USPTO set to award $70m contract to improve AI-driven patent search

Office intends to sign five-year contract with Accenture Federal Services | Deal includes maintenance of patent search AI capabilities and enhancements to system.

The US Patent and Trademark Office (USPTO) is set to award $70 million to a contractor for maintaining and enhancing its AI-powered patent search.

Last week (February 15), the office announced its intention to grant the five-year contract to Accenture Federal Services (AFS), which was “the only known qualified source” for the job.

Under the contract, expected to be awarded on April 1, AFS will provide a “full system development effort” to maintain the operation of the USPTO’s patent search AI capabilities and provide new enhancements to the component.

AFS represents government agencies in the US and is based in Arlington, Virginia. It is a subsidiary of Fortune Global 500 company Accenture, a private consulting firm headquartered in Dublin.

Deploying AI for prior art search

Over 9,000 examiners and supervisors use the office’s Patents End-to-End (PE2E) Search tool, which has AI functionality built in to improve prior art search.

PE2E is a web-based system that provides examiners with a set of tools to use in the patent examination process. PE2E Search sits within this system, and contains both US and foreign published documents.

The USPTO has been incorporating AI capabilities into its search system for some years, introducing the AI-based ‘More Like This Document’ feature in 2021 and the ‘Similarity Search’ in 2022.

The ‘Similarity Search’ feature allows examiners to input certain information including Cooperative Patent Classification (CPC) symbols, text snippets and words, and uses AI models to generate a list of domestic and foreign patent documents that are similar.

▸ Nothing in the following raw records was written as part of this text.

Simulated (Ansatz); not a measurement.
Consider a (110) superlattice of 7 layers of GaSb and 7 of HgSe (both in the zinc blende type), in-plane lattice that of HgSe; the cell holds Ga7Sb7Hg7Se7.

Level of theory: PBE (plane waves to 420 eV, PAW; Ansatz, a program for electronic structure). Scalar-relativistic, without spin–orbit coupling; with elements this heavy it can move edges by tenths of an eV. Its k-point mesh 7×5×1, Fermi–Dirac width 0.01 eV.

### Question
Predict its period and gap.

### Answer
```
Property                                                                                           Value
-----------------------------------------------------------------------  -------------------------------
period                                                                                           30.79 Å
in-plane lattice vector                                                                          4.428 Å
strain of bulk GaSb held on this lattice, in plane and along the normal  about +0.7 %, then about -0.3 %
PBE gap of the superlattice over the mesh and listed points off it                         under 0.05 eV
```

In August last year, the USPTO said it was seeking “to broaden its understanding of the commercial marketplace in order to improve prior art search through the deployment of artificial intelligence”.

Through a request for information, it invited potential partners to demonstrate their solutions to meet its requirements for patent search AI, including machine learning operations.

‘Responsible’ generative AI

In May last year, USPTO director Kathi Vidal said the office would “love” to use generative AI but that it had to be “responsible” before being incorporated.

This could include in the USPTO’s trademark work, she added, for example in image searches.

Speaking at the International Trademark Association’s annual meeting in Singapore, she also expressed concern over data usage and AI.

“If you’re making filings at the USPTO and you expect that information to be kept confidential, you probably don’t want us feeding it into an AI system to become part of a broader data set,” said Vidal.

Earlier this month, the USPTO issued guidance to judicial boards on the use of AI in legal proceedings.

This clarified existing regulations and outlined their applications when AI is used in the preparation of submissions for the Patent Trial and Appeal Board and Trademark Trial and Appeal Board.